Just three days before leaving the White House, President Barack Obama sent a second installment of US$500 million to the United Nations Green Climate Fund, leaving $2 billion outstanding on the $3 billion the U.S. originally committed to the fund.
There is little prospect that incoming president Donald Trump will make good on the rest of the debt. (Not that he’s been in the habit of making good on his debts.)
More than 100 organizations and more than 100,000 people had urged Obama to transfer the full $2.5 billion to the GCF.
“The Obama administration is refusing to let president-elect Trump’s posse of oil barons and climate deniers dictate how the world responds to the climate crisis,” Tamar Lawrence-Samuel of Corporate Accountability International, which led the campaign, told The Guardian.
“Tens of thousands of people around the world called on President Obama to step up before Trump takes the keys of our government and tries to reverse decades of climate progress,” she added. Even though Obama’s final payment was just an installment, Lawrence-Samuel asserted that “this victory is the climate justice movement’s opening salvo to the Trump presidency. And we’re not going away.”

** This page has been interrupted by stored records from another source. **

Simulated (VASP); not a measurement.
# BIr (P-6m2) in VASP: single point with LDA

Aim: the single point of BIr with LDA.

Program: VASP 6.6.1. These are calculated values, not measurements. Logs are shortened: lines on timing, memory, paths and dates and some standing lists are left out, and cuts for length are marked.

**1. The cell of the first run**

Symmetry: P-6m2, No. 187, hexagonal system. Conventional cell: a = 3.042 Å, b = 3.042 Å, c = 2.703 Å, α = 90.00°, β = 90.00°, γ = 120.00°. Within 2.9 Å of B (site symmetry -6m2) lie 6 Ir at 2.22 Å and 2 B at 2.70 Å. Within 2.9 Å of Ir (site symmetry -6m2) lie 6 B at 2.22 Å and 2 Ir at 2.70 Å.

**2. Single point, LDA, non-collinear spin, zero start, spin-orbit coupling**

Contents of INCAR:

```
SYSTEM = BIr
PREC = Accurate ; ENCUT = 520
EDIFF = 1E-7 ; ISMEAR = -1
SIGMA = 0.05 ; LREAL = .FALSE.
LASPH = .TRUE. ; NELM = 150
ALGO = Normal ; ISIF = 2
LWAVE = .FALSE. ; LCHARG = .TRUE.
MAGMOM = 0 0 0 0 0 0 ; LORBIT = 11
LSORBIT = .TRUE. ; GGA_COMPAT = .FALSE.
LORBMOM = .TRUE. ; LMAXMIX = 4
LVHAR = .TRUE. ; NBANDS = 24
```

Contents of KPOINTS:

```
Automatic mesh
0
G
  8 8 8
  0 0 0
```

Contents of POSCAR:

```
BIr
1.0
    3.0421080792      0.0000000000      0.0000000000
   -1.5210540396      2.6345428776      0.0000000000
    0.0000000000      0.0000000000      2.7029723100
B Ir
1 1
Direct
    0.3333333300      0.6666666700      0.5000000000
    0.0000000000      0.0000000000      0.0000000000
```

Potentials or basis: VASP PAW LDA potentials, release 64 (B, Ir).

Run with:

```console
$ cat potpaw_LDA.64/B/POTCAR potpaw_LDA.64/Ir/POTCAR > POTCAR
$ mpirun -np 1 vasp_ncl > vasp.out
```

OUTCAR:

The Guardian notes that the GCF was a central element of the Paris Agreement. “Established in 2010, it is financed by wealthy countries and used to assist developing countries with adaptation and mitigation. It was widely seen as a key measure to bring both rich and poor countries to the negotiating table.”
At COP 22 in Marrakech, developing country delegates and their supporters were frustrated at the slow pace of climate finance negotiations, particularly as in relation to funding for climate adaptation in the world’s most vulnerable countries and regions.